The Forest Advisory Committee (FAC) under the Ministry of Environment, Forest, & Climate Change (MoEF&CC), has flagged anomalies by the State Forest Department in identifying land for compensatory afforestation (CA).
In a recent FAC meeting held in the last week of September, the MoEF&CC has deferred a proposal submitted by M/s. MSPL Limited after detecting a slew of incongruities in the identification of land for CA in Belagavi district.
As part of the proposal, the company identified non-forestland in Survey Nos. 6/3, 6/4, 6/5, and 6/6 of Amagaon village, Jamboti Hobli, Khanapur Taluk, and Belagavi district located within the limits of Bhimgad Wildlife Sanctuary and measuring about 30 hectares, for CA.

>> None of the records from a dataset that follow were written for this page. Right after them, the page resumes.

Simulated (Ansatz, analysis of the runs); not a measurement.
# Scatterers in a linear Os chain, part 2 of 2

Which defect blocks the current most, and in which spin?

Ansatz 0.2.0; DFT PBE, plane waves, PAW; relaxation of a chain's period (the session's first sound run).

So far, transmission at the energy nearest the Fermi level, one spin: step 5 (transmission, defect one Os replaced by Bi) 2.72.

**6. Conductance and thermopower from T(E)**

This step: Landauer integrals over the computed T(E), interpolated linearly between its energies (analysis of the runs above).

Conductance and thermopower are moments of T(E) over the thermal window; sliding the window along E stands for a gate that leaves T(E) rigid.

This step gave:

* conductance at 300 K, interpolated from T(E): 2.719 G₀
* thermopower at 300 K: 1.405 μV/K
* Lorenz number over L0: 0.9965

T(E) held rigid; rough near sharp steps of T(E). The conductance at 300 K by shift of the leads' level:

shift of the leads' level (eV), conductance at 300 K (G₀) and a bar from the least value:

These parcels were subsequently transferred and mutated in favour of the Forest Department in January 2023, and CA suitability certificates were issued by the Deputy Conservator of Forest (DCF), Belagavi division, against two earlier forest clearance proposals.
However, the minutes of the FAC meeting indicate that the same parcels of land were later found to have been notified as “Deemed Forest” under a Government of Karnataka notification dated May 5, 2022. Despite this, the land had been recommended for CA without proper verification of its legal and ecological status.
Subsequently, on November 11, 2024, the DCF, Belagavi division, wrote to the Deputy Commissioner, Ballari, requesting the removal of these survey numbers from the deemed forests’ list, stating that the lands were privately purchased. Based on this, the former sought for the deletion of the survey numbers from the deemed forests’ list, confirming that they had been erroneously included despite being private properties.
What transpires from the above correspondence is the contradictory sequence — of recommending private lands as “non-forestland” for CA, and later seeking their removal from the deemed forests’ list, thus underlying a casual approach to a serious subject.
Right To Information (RTI) activist Raghavendra said that the issue has brought to light procedural lapses and a lack of due diligence within the Forest Department in the identification of CA land.
He pointed out that officials of the Belagavi Forest Division had recommended compensation to at least 10 “ineligible beneficiaries” under the voluntary relocation programme from Talewadi village, even though the land for relocation had been privately purchased by an individual from Hassan as part of CA.
There is a disturbing pattern of lapses and negligence in land verification and CA recommendations by Karnataka Forest officials, said Mr. Raghavendra, and urged the government to order a comprehensive departmental inquiry and fix responsibility for such negligence. He cautioned that such lapses not only erode public trust but also defeat the very purpose and spirit of the Forest (Conservation) Act, 1980.